My friend Ting and I signed up a 1.5-day tour, with the first half-day visiting some natural springs and caves on the edge of the national park, and the second day in the park on safari from dawn to dusk. 

(Pictures of the National Park) 

Unfortunately, we didn’t spot any elephants except for their footprints on day 2, but we went down to an underground cave on day 1 and later saw millions of bats flying out of another cave. It was the most unforgettable evening of this trip.

To be honest, I was scared of bats. I mean, just look at them, dark and hairy…like a rat except it can open its wings, fly around and cling to you…They are often in the ominous scenes in the movies. Between bats and me, there is a huge gap filled with incomprehension and fear. 

When our tour guide brought us to an underground cave, telling us that we’re about to see many interesting things including about two hundred bats, I was excited and scared at the same time. Going down the stairs step by step, my heart was drumming fast. We were told to stay quiet to not scare off the bats. Each of us was given a torch, and I clung to it as darkness swallowed us on our way into the cave. 

(Picture: looking from below, the entrance of the underground cave)

We were using our torches to light up the path ahead of us until our tour guide stopped us with a giant grin. “Now, look up.” Our group, about seven people, cast our torchlights to the ceiling. Scattered spotlights flinging around. Above us, I saw a patterned ceiling of the cave, filled with black clusters all over. This nature formation almost like stalactites made me cringe. People with trypophobia would probably faint. Upon taking a closer look, I realized some of these black spots were actually bats! At this point, the ceiling was about three meters above us. I observed these creatures carefully as our tour guide explained to us their behaviors. 

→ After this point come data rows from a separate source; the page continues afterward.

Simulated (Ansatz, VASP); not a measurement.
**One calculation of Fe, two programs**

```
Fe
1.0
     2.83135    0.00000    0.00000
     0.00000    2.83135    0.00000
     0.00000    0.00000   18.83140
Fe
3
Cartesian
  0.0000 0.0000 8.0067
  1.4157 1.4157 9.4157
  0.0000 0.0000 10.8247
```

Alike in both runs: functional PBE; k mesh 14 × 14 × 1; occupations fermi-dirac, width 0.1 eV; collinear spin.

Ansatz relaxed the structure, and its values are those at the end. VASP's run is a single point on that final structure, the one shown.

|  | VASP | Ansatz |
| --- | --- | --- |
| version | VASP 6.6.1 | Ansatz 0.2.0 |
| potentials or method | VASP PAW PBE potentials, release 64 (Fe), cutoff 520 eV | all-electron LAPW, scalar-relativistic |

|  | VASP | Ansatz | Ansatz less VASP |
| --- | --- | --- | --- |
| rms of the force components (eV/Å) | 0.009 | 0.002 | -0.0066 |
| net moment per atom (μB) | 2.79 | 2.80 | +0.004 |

(Picture of the cave ceiling and a few bats)

“They are sleeping, and see their ears moving? They can see and hear us. Later tonight, we will go see THE bat cave, there are 2 million bats! This one only has about 200,” our tour guide smiled with much excitement.  

Our guide explained that the cave remains at 28 degrees Celsius. He stopped at one point and picked up the ground dirt. “Touch it,” he said. We took turns touching it. “Do you know what this is? It’s always dry despite the humidity in the air.” None of us knew, so he continued, “these are guano, the excrement of bats…” Great, I just touched bat poop. But it was actually pretty, almost shiny under the torchlight. “Nowadays they’re used as fertilizer. But in the past, Chinese people use it to invent gunpowder!”

As we weaved deeper into the cave, the air felt more stuffy and humid. We saw many statues of buddhas and platforms for worship. It reminded me of the scenes in Tomb Raider when Lara Croft sailed through the Devil’s Sea and the island of Yamatai to Himiko’s sarcophagus. “This totally feels like tomb-raiding,” I thought to myself. 

(Picture of inside the cave, Buddha)

The ceiling got lower and lower, and I could see the bats above us clearer and clearer. Our guide explained to us that they were just like humans, some were introverted and some preferred to be in groups. “Bats always have their own spots. Look at this one, this is Jimmy.” He pointed to a bat on the wall at our eye level. The little bat hung himself alone in the middle of an empty wall. “He’s pretty antisocial.” Jimmy had his little nose twitching and ears moving, flying around and above us with baby noises. After learning much about bats and observing them at close proximity, my fear started disappearing. 

(Picture of us in the cave)

But my fear, my fear of bats and being down here surrounded by darkness all went away after this incident. 

Deep down in the cave at a relatively open space next to tree roots hanging from above, our tour guide told us to form a circle. “Now, let me show you something,” he grinned, “turn off your torchlights, please.” We were like, what?! Down here meters below the ground, the only way we could see were with our torch lights. He assured us it would be fine. I was still scared. I held on to my friend Ting’s hand. One by one, we turned off our lights. “Just listen, and see,” he whispered softly. What happened next was amazing. 

Darkness, complete darkness, and silence, absolute silence. During this period less than a minute, I felt like being transferred away from earth. I tried so hard to see and hear with my eyes and ears wide open. But nothing. I felt all my senses being cut off and that I’m the only person in this world. Trust me, I have been alone at night with the lights off, but this was completely different. For a second, I forgot that I was actually breathing because everything: light, noise, and air…all seemed to be vacuumed away. 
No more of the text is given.